Hi,
At the end of the forward propagation implementation in the blue fonted “what you should remember”, it says:
" A convolution extracts features from an input image by taking the dot product between the input data and a 3D array of weights (the filter)."
My understanding from the course is that it is not the dot product, but rather the sum of element-wise multiplication. Am I mistaken?
Thanks!
Hello @1492r,
Your understanding is correct! Only that the lab’s description is also not wrong.
A common understanding of a dot product is the dot product between 2 vectors. Such dot product is also the sum of element-wise multiplication as you said.
Now we know that the filter and the image are both not vectors, so what is the dot product between two non-vectors, or between two tensors? I think the key here is to expand the rule of “sum of element-wise multiplication” to tensors.
Below is an example of using a numpy function called tensordot to do a “tensor-dot” operation on two tensors that are both not vectors, and the result of the tensordot is 13 and you can easily verify it by doing the “sum of element-wise multiplication” by hand.
filters = np.array([
[1., 2.],
[2., 3.],
])
image = np.array([
[1., 2.],
[1., 2.],
])
np.tensordot(filters, image) #13
Cheers,
Raymond
Hi, Raymond,
Thank you for the quick and detailed reply!
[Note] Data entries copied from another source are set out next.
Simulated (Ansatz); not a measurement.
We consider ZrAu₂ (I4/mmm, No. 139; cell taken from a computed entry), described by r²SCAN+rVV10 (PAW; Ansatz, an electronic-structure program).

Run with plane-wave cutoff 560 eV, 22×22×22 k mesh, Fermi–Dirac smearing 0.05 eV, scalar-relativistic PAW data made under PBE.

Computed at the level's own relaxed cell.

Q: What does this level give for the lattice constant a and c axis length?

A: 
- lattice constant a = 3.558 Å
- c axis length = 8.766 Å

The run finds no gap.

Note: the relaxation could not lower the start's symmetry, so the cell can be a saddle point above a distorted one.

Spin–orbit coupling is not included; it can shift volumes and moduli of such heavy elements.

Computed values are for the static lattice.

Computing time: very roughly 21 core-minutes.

It’s been a very long time since when I learned this part of math in school. But my impression of the dot product of two matrices should be a matrix. In your example it should be:
[(1X1+1X2), (1X2+2X2)],
[(2X1+3X1), (2X2+3X2)]
Correct me if I am wrong on this. If I am not, do you suggest in deep learning a different definition is applied?
Thanks!
Hello @1492r,
I think you are talking about matrix multiplication which multiplies two matrices to produce a third matrix.
Matrix multiplication is different from dot product. In general maths, they are still different. They are not special cases in deep learning and we do not have different definitions in deep learning.
Cheers,
Raymond
Aha. Good to have this confirmation!
Thank you, Raymond!
You are welcome, @1492r!